Tuesday, April 8, 2008

Christology


Not all our lectures here are directly to do with formation - about half the course is general updating of theology. Today and yesterday we had such lectures with Fr Bob Schreiter, who gave us a masterful overview of contemporary Christology (the study of the person and actions of Jesus). He spoke, as he always does, without notes, and without a wasted word.

His overview pulled together and synthesised so much of what I'd learnt in seminary and read since, and pushed it forward. He made sense of so many smaller pieces of information I'd heard and read and put it all in context.

He covered the phases of the "Quest for the Historical Jesus" - the project since the 18th century of using archaeology and analysis of ancient texts etc to help sort out what in the gospels might be additions, interpretations or exagerrations from what Jesus actually said and did. The more extreme edges of this movement deny any supernatural attributes of Jesus - no virgin birth, no miracles, no resurrection. Albert Schweitzer declared in 1906 that this quest had largely failed, because the images of Jesus presented usually looked a lot like the researchers, revealing that much of such research is very biased. I think too that many of the wackier theories about Jesus at the Da Vinci Code end of the spectrum are largely the product of PhD students needing to find something to write a thesis about. Shreiter sees this quest as having exhausted most of the source material, and barring a new discovery like the Dead Sea Scrolls will largely fade out, supplanted instead by continued reflection on the significance of Jesus in our present time.

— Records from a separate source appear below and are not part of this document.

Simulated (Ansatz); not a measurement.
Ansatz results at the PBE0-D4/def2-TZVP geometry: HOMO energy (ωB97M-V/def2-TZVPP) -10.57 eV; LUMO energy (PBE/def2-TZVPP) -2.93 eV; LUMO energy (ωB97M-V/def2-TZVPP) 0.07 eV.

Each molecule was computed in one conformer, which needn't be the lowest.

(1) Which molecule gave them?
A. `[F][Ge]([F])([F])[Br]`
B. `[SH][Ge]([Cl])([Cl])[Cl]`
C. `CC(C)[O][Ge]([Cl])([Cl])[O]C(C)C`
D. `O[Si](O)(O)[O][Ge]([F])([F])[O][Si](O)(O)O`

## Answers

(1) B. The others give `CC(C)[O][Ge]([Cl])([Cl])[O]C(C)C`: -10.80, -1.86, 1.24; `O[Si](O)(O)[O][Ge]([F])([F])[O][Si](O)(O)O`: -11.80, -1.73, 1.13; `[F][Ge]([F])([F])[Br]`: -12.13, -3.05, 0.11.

He showed that in recent decades more useful scriptural scholarship has turned to look at the culture of Israel at the time of Jesus, and to understand Jesus in his context. For example, to look at the situation of of Israel, occupied by the Romans in 30AD. The central question for Jews of the time was how to be faithful to their religion and survive in the political and economic climate. So the different social groups mentioned in the gospels: Sadduccees, Pharisees, Essenes and Zealots all reflect different positions on this question, from collaboration with the Romans (Sadduccees) to armed rebellion (Zealots).
He also covered what for me is the most contentious issue of gospel scholarship - the resurrection of Jesus. The more liberal scholarship of last century usually arrived at saying that there was no such thing as an empty tomb, but that the disciples experienced Jesus as alive in their hearts, and created symbolic accounts of the empty tomb to describe this. I have never accepted this. But Bob Schreiter taught that the most credible position is led by UK Anglican Bishop NT Wright (whom Bishop Bede often quoted to me) who traces the Jewish and pagan roots of the notion of resurrection in the centuries prior to Jesus, and re-examines the gospels themselves, and concludes that historically the tomb was empty and that the disciples did have various experiences of Jesus' "transphysical" body afterwards. The empty tomb itself is not proof of resurrection, but put together with the disciples continued experience of Jesus in prayer it was the concrete launchpad for an understanding of Jesus' resurrection, which led to further reflection both about the nature of Jesus as being more than human (divine, Son of God) and about human destiny (to share in the resurrection). It was reassuring to hear a significant scholar reaffirm what I have always held to.